Interview With Lee W. Metcalf


From the interview with Lee W. Metcalf of Richland, WA conducted by Henry West July 7, 2002 at the Fort Worden History Center. Mr. Metcalf served in the 248th Coast Artillery at Fort Worden in 1939 and 1940, when he was 18 years old. During World War II he served in the 104th Infantry Division, and saw action in Europe. He died on February 4, 2003. Here he described guard duty at Fort Worden:

“I suppose the most interesting or exciting part (of service at Fort Worden) I played was walking guard post. We spent our off-duty time in the guard house. We called it the guard shack. Across the street from the guard shack was the dirigible hangar, which was empty. That was one of the posts we had to walk. On the changing of the guard, those who had .45 calibers would stand on the front porch of the guard house, point them toward the dirigible hangar and unload. Apparently a lot of them didn’t know how to unload properly and they would squeeze one off, and it would bang off of the hangar. It was just a big laugh and there were a lot of dings in that building.”

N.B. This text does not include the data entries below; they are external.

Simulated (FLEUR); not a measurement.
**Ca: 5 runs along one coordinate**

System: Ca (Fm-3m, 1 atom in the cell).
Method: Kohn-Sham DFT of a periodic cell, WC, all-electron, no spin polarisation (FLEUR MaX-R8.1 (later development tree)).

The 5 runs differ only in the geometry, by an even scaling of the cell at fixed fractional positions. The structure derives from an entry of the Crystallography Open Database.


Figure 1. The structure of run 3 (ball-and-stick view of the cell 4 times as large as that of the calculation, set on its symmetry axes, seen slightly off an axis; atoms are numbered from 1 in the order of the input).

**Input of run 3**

{Note: The Guard House now serves as a gift shop and visitor information center and the dirigible hangar has been converted into McCurdy Pavilion, a large performance space.}

Here he described some of his experiences during the final days of World War II in Germany:

“We were in Bitterfeld on the Mulde River, a tributary of the Elbe. I hung around with the guys of the G Company. They had the ferry going across the river, which was a current driven ferry, strung on a cable. They’d turn it one way and the current would wash it that way, and they’d turn it the other way and it would wash it back. They brought a lot of Russians over on that. We’d shake hands and try to understand each other. What shocked me was the women in uniform. Our division had liberated quite a few Russian prisoners and we got to know them in that dimension of the war. One night I was in the Jeep with my lieutenant, about three o’clock in the morning we heard a bunch of noise. We looked off and there was a big blaze going. You could just see the reflection in the sky. I asked the lieutenant, ‘What do you suppose is going on over there? Didn’t hear any firing or anything.’ He told me, ‘That’s the way the Russians celebrate,’ he said. ‘They go into a town, they do their dancing and drinking, and then they set iton fire.’ It was pretty lively with those guys.”